Wednesday, January 28, 2015

Narrative, Language, and Medium

So, last year I was asked if I'd write an article for a special issue of an Italian online journal called Between, which is the journal of the Italian Association of Comparative Theory and History of Literature. The theme of the special issue is Technology, Imagination, and Narrative Form, and they asked me to do something media ecological, not surprisingly.Well, more precisely, the exact theme is Tecnologia, Immaginazione, Forme del Narrare, and I've linked it to the journal issue page so you can go take a look, there are quite a few articles, and a good number of them are in English, including mine.

So, okay, the title of my article is Notes on Narrative as Medium and a Media Ecology Approach to the Study of Storytelling and if you click on that link it'll take you to a page where you can see the article online, but through a funny little window. Anyway, you can download the PDF from there, if you care to.

So, anyway, I know, so far this isn't much of a post, substance wise, but wait, there's more. You see, I let folks know about it on the Media Ecology Association's e-mail discussion list, and received a query from someone on the list who is not very knowledgeable about the field, and was skeptical about the idea of language as medium, which I discuss in the article. I provided some explanation, and thought it was worth sharing a modified version of it here on good old Blog Time Passing.

So here goes:


In regard to applying to language the idea that each medium has its own bias, that refers in particular to linguistic relativism, also known as the Sapir-Whorf Hypothesis, which says that different languages give us different tools for thought, and different ways of viewing the world. Each language then has its own bias, which is why you cannot be fluent in another language if you are transposing word for word, instead you have to think in the other language. Linguistic relativism was not solely the idea of Edward Sapir and Benjamin Lee Whorf, there was also Dorothy Lee, George Orwell (in 1984) and long before them, Wilhelm von Humboldt.

Related to linguistic relativism is the general semantics of Alfred Korzybski and others, who regard language in general as having a bias based on its abstracting of perception (itself an abstracting of reality), and in understanding language as a tool, and therefore take the position that modifying the tool can modify our ability to understand and relate to reality, hopefully for the better. Also related are various philosophies regarding symbolic form on the part of Whitehead, Russell, Wittgenstein, Cassirer, Langer, etc. And more recently, there is the metaphor theory of Lakoff and Johnson, which argues that all language is metaphorical, and the metaphors embedded in language influence the way we experience the world.
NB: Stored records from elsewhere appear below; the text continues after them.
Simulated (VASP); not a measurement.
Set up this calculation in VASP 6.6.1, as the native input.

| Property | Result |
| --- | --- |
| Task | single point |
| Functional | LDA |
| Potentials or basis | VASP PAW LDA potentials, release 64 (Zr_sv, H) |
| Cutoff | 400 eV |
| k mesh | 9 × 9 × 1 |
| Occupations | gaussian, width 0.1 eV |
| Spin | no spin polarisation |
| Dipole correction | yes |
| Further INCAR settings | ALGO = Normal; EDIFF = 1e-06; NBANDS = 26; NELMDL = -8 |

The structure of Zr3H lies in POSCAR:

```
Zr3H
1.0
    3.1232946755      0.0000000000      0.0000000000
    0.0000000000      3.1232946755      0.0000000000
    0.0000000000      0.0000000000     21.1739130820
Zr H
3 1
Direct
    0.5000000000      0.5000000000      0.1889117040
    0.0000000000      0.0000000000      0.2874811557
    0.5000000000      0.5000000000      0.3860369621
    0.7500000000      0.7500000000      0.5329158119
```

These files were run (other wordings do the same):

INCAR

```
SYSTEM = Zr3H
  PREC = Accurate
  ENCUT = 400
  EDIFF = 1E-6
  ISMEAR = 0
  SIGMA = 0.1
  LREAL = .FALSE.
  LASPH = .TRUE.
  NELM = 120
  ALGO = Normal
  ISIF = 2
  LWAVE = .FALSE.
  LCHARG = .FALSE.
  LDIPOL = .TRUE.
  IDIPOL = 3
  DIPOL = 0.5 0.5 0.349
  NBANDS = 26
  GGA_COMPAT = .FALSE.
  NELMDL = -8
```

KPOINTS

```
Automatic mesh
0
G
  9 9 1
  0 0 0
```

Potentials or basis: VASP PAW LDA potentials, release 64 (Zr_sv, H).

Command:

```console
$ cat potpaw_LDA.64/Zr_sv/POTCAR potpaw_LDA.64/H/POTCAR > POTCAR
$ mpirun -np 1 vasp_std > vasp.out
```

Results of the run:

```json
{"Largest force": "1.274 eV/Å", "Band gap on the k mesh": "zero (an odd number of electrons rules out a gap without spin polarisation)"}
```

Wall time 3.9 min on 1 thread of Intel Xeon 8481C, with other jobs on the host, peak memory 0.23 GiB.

The Sapir-Whorf Hypothesis was broadened in several ways, notably by Edmund Carpenter working with McLuhan, to apply to media, also by Edward T. Hall to apply to culture (defining culture as communication), and by Postman to apply to the general idea of structures underlying all things. An earlier connection was made by Sergei Eisenstein in referring to the language of film. In the field of media ecology, the classic essay is Carpenter's "The New Languages" which appeared in the Explorations journal in the 50s, the Explorations in Communication collection in 1960, and has been reprinted many, many times in anthologies on media and communication. The idea also appears in Understanding Media of course, in the chapter on media as translators, and in the appendix to the critical edition. In Carpenter's essay, he says that all languages are media, and media are our new languages, with their own counterpart to vocabulary and grammar, and following Sapir-Whorf, their own inherent bias as to how the world is viewed.

While the idea of linguistic relativism was suppressed by Chomsky and his followers in linguistics, it's made a comeback in the post-Chomsky era.

As for the quote, "Language is the medium of literature as marble or bronze or clay are the materials of the sculptor," from Edward Sapir's classic work, Language: An Introduction to the Study of Speech, the word medium had been in use at the time he was writing (circa 1921) to refer to the material artists use. It's similar to the way that Harold Innis later uses medium to refer to writing surfaces, categorizing them as heavy or light, each associated with cultural biases towards time or space, respectively.

So Sapir is saying that language is the basis of literature in the same way that paint and canvas are the basis of painting. It's what we call an analogy. And it's an early reference to language as a medium, at a time when the term medium was not widely used to refer to what was traditionally known as the press and speech, so that it shows the concurrent evolution of terminology and the media ecological insights that go with it.

But the idea that literature is a function of language is not at all limited to media ecology. That's the basis of the humanities tradition of modern languages, the study of language and literature together, also known as philology (which Tolkien was a professor of, and forms the foundation of his fiction, based on fictional languages; Humboldt was also a philologist), and which can be traced back to the medieval trivium, to rhetoric and especially grammar, the subject of McLuhan's doctoral thesis, and before that to Talmudic scholarship. The bias of a language means that different languages are associated with distinctively different literatures, that there are aspects of French literature that cannot be understood unless you understand what is distinctive about the French language, and that cannot be translated into another language.

So, all of this is foundational within the field of media ecology, and summed up by saying, the medium is the message. And as a wise man once said, all the rest is commentary, go and learn it.


And that's the story, miei amici, so ciao, for now!

2 comments:

raw poetry by donna snyder said...

I thoroughly enjoyed this brief rendition of your painter. I don't really see how the idea, that language is to literature as paint and canvas is to painting, can be controversial or seen d anything but a given. Likewise the belief that specific languages affect the way spreadsheets of those languages think, feel, and express themselves. Nice to read you again, Professor.

Lance Strate said...

Thank you very much, Donna, nice to hear from you as well!